Beyond the Orange: Pioneers in a Land of Thirst and Peril by Marius Diemont
My rating: 3 of 5 stars
In May 1844 Frank Bassingthwaighte, a blacksmith turned sailor, was at St Helena Island when Thomas Lawton a trader from Walvis Bay came aboard his ship, and recruited him to work for him and and his partners, so he transferred to the Susan and went back to Walvis Bay with Lawton, whose partners, Ben Dixon and James Morris (erroneously referred to as Thomas Morris in the book), had a contract to supply meat to the British garrison on St Helena.
This book is the story of Frank Bassingthwaightte and his eldest son James, several of whose descendants still live in Namibia today.

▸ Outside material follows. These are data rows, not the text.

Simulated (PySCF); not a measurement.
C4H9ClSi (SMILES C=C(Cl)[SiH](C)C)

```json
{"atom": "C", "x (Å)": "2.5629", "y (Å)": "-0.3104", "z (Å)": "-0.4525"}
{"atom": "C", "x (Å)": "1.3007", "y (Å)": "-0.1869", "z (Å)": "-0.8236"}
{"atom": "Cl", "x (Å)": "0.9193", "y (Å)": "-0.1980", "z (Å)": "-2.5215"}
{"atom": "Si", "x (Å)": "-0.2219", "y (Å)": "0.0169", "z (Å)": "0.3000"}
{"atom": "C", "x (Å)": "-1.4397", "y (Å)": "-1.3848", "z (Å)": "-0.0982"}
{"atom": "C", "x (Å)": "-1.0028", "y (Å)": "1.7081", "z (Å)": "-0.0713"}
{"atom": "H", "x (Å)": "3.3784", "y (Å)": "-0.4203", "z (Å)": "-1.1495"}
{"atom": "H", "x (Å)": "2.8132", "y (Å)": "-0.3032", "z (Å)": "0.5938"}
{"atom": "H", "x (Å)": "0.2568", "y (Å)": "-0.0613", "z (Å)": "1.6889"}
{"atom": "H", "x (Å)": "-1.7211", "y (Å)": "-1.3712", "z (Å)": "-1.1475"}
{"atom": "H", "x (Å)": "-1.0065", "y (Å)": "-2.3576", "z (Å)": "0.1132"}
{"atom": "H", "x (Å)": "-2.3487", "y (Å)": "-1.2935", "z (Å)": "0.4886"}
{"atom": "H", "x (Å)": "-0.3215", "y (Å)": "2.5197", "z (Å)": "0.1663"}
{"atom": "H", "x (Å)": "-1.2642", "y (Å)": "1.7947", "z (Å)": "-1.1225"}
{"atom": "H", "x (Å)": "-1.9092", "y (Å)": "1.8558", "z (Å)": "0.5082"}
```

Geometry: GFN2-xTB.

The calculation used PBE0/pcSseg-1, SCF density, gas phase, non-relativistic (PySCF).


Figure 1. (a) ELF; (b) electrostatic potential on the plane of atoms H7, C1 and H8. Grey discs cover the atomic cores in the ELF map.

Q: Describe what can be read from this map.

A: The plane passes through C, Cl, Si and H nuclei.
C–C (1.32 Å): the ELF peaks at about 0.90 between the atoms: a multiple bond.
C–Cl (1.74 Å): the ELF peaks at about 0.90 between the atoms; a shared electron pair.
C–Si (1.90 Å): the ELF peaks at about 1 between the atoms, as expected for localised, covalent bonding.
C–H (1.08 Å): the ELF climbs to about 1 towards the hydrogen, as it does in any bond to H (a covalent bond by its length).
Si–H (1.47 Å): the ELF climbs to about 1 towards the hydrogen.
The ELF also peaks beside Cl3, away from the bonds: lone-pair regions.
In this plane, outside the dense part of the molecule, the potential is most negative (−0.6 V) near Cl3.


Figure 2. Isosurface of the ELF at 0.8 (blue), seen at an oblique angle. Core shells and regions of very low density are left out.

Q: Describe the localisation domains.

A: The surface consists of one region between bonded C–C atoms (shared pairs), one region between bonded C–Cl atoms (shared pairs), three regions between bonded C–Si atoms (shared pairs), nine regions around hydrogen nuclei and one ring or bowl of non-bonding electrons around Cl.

Frank Bassingthwaighte married the boss’s daughter — Rebecca Dixon — which did little to advance his career, since they lost the contract a few years later, and the partnership broke up. The Dixon family moved to the Northern Cape, where they had a farm, and the Bassingthwaightes also lived there for part of the time, and young James stayed with his grandparents until he was 9 years old, and then went back to Namibia to join his parents, and found himself kept busy working as a herdboy, wagon driver and various other jobs.
The Bassignthwaightes were sometimkes farmers, sometimes traders, and sometimes hunters, but their hard work did not make them rich, and they had long thirsty treks through the semi-desert country of the Northern Cape and Namibia with little to show for it except dead oxen and horses that had died of thirst.
Towards the end of his life Frank was infirm and could not do much, but he still travelled around with his son, apparently loving the wandering nomadic life.
James Bassingthwaighte married Philipina Von Schlicht — according to her father she was marrying beneath her — and they had several children. She died young, and James brought up his family as a single parent. The Germans took over Namibia, and the Bassingthwaightes lost the family farm at Neuheusis because they lived in such remote areas that they did not hear of the regulation requiring them to register it until it was too late.
In the First World War the South Africans invaded and took over from the Germans, and threatened to intern James Bassingthwaighte as an enemy alien. They asked his nationality and he replied, “I am the son of an Englishman, born in this country. During my life I have lived under the rule of Hottentots, Hereros and Germans. I don’t know what I am, but perhaps you bcan tell me.”
It’s an interesting story of hard lives, well told.
That’s the end of the review on Good Reads, but there are a few things to be added. The James Morris referred to above was the brother of my wife Val’s great great great grandmother Frances Morris, who married Frank Stewardson (also mentioned in the book as having been mauled by a lion). The book was recommended to me by another descendant of the Stewardson/Morris family, Jean Mary Gray, when I mentioned to her that we were hoping to visit the Northern Caspe later in the year to see some of the places these ancestors passed through in their travels. It turned out that the publisher, Gabriel Athiros, is a mutual Facebook friend, and he very kindly sent us a copy of the book free of charge.
I noted that there are a couple of inaccuracies in the names in the book, but that is not surprising. It took us more than thirty years of family history research before we found out the first names of Francis and Frances Stewardson, and we are still trying to sort out the Morris family. We do know that the partner of Ben Dixon and Thomas Lawton was James Morris, not Thomas, though his father was Thomas, and he had a brother and two nephews named Thomas. One of the nephews may have taken over the business after the partnership dissolved.